Question

Find the Maclaurin polynomial of degree \(n\) for the given function. $$f(x)=\frac{1}{1+x}, \quad n=4$$

Short answer

The Maclaurin polynomial is \(P_4(x) = 1 - x + x^2 - x^3 + x^4\).

Step-by-step solution

Understand the Function

The given function is \(f(x) = \frac{1}{1+x}\). A Maclaurin series is a Taylor series expansion of a function about \(x = 0\).

Identify the General Formula

The Maclaurin series for a function \(f(x)\) is given by the sum of \(\frac{f^{(k)}(0)}{k!}x^k\) from \(k = 0\) to \(n\). Here, \(n = 4\).

Determine the Derivatives

Compute the first few derivatives of \(f(x)\): 1. \(f(x) = \frac{1}{1+x}\).2. \(f'(x) = -\frac{1}{(1+x)^2}\).3. \(f''(x) = \frac{2}{(1+x)^3}\).4. \(f'''(x) = -\frac{6}{(1+x)^4}\).5. \(f^{(4)}(x) = \frac{24}{(1+x)^5}\).

Evaluate Derivatives at \(x = 0\)

Substitute \(x = 0\) into each of the derivatives:1. \(f(0) = 1\).2. \(f'(0) = -1\).3. \(f''(0) = 2\).4. \(f'''(0) = -6\).5. \(f^{(4)}(0) = 24\).

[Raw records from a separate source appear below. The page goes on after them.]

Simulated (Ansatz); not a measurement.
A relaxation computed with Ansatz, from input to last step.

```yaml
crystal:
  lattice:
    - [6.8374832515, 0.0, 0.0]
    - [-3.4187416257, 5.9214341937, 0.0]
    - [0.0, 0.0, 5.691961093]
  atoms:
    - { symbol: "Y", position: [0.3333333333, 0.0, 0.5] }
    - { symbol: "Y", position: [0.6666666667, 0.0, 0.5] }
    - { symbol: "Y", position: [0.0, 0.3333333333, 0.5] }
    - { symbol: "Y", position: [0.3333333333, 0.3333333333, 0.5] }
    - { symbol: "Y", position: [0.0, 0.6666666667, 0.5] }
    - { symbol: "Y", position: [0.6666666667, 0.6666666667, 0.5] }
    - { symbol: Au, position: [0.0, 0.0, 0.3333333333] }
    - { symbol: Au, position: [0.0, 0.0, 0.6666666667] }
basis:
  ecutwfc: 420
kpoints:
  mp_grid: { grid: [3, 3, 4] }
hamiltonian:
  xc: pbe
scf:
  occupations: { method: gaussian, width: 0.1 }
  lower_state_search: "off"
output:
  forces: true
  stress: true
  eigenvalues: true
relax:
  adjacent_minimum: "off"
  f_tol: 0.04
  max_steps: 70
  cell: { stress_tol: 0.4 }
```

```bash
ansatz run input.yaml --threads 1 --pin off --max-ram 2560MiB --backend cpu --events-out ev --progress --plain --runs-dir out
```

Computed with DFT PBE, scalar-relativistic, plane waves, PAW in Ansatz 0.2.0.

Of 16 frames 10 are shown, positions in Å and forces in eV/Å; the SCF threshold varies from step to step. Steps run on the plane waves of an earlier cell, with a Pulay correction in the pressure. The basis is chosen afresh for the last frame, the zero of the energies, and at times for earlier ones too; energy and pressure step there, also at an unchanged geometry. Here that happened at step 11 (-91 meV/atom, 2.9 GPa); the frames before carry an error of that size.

Construct the Maclaurin Polynomial

Now, substitute the results back into the Maclaurin formula:1. \(P_4(x) = \frac{1}{0!} x^0 - \frac{1}{1!} x^1 + \frac{2}{2!} x^2 - \frac{6}{3!} x^3 + \frac{24}{4!} x^4\).2. Simplify the coefficients: - \(1 - x + x^2 - x^3 + x^4\).

Final Answer

The Maclaurin polynomial of degree 4 for \(f(x) = \frac{1}{1+x}\) is \(P_4(x) = 1 - x + x^2 - x^3 + x^4\).

Key concepts

Taylor series

A Taylor series is a mathematical method for approximating a function with an infinite sum of terms. These terms are based on the function’s derivatives at a single point. The Taylor series can be defined for any function that is infinitely differentiable at a particular point. The general form of a Taylor series centered at a point \(a\) is:

• \(f(a) + \frac{f'(a)}{1!}(x-a) + \frac{f''(a)}{2!}(x-a)^2 + \cdots\)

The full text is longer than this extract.